Supreme Court rejects Fernley demand for more Lyon County tax money
The Nevada Supreme Court on Thursday unanimously rejected Fernley’s attempt to get a bigger share of Lyon County’s tax revenues.
The court agreed with District Judge Todd Russell when Fernley incorporated as a city, it failed to assume responsibility for any of the public services the so-called C-Tax is designed to pay for. Instead, the city left it to Lyon County to provide Fernley’s police and fire protection, road maintenance and other government services such as park maintenance.
“The Department of Taxation informed Fernley on multiple occasions that it would not receive increased C-Tax distributions if it did not provide services under NRS 360.740,” or enter an interlocal agreement to help pay for those services.

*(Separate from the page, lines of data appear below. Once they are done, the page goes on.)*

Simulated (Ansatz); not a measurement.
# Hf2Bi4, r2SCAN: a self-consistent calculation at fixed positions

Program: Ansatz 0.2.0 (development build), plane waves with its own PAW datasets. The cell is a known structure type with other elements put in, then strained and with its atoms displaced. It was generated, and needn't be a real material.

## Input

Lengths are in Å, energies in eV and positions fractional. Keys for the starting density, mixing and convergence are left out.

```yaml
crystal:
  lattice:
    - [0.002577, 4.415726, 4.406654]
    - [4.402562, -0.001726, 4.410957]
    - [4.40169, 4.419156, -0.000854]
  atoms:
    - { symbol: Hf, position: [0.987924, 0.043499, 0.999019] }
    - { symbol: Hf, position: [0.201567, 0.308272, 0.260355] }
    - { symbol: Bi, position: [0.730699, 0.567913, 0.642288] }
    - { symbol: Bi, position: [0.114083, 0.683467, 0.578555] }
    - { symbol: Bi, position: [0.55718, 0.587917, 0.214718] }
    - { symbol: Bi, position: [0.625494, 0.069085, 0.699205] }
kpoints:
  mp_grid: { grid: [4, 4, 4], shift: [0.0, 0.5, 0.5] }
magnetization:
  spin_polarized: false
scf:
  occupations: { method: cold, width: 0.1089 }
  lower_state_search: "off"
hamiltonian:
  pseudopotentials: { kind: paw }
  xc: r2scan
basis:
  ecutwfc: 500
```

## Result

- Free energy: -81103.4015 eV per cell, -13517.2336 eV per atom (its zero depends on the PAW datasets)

Despite those warnings, the opinion states, Fernley incorporated July 1, 2001, and “Lyon County continued to provide Fernley with all of its services.”
Fernley argued it receives far less revenue than other Nevada cities with similar populations. Fernley received just $133,050 in 2013 while Elko got $7.3 million and Boulder City $8.88 million.
But, the opinion states, those cities provide general government services.
The C-Tax (Consolidated Tax) consists of six different levies: the liquor and cigarette taxes, real property transfer tax, basic city-county relief tax and supplemental city-county relief tax plus the motor vehicle privilege tax. It’s apportioned to county government and the various city and special districts in each county according to a formula that was designed to accommodate changes including growth and encourage local governments to provide general government services.
Fernley didn’t apply or offer to provide those sorts of services until seven years after incorporation. The Supreme Court said that’s beyond the four-year statute of limitations for making changes to the tax distribution scheme.
Fernley officials argued since they are the only city to incorporate after passage of the C-Tax, the law amounts to unconstitutional special legislation. The high court disagreed pointing out the law would apply to any other town seeking to incorporate now: “When Fernley incorporated without creating or assuming services, it singled itself out from increased C-Tax distributions.”
“The Legislature wanted to avoid new local governments that emerge to take advantage of extra tax funds without providing any benefit to its residents,” the opinion concludes. “In this case, Fernley presents the exact situation the Legislature evidently sought to avoid: Fernley incorporated hoping to collect more tax distributions but it has not provided any new benefits to its residents beyond those it provided when it was an unincorporated town, nor has it assumed the fiscal responsibility of Lyon County for providing its services.”
The city has also tried for the past three legislative sessions to get that body to provide it more money — without success.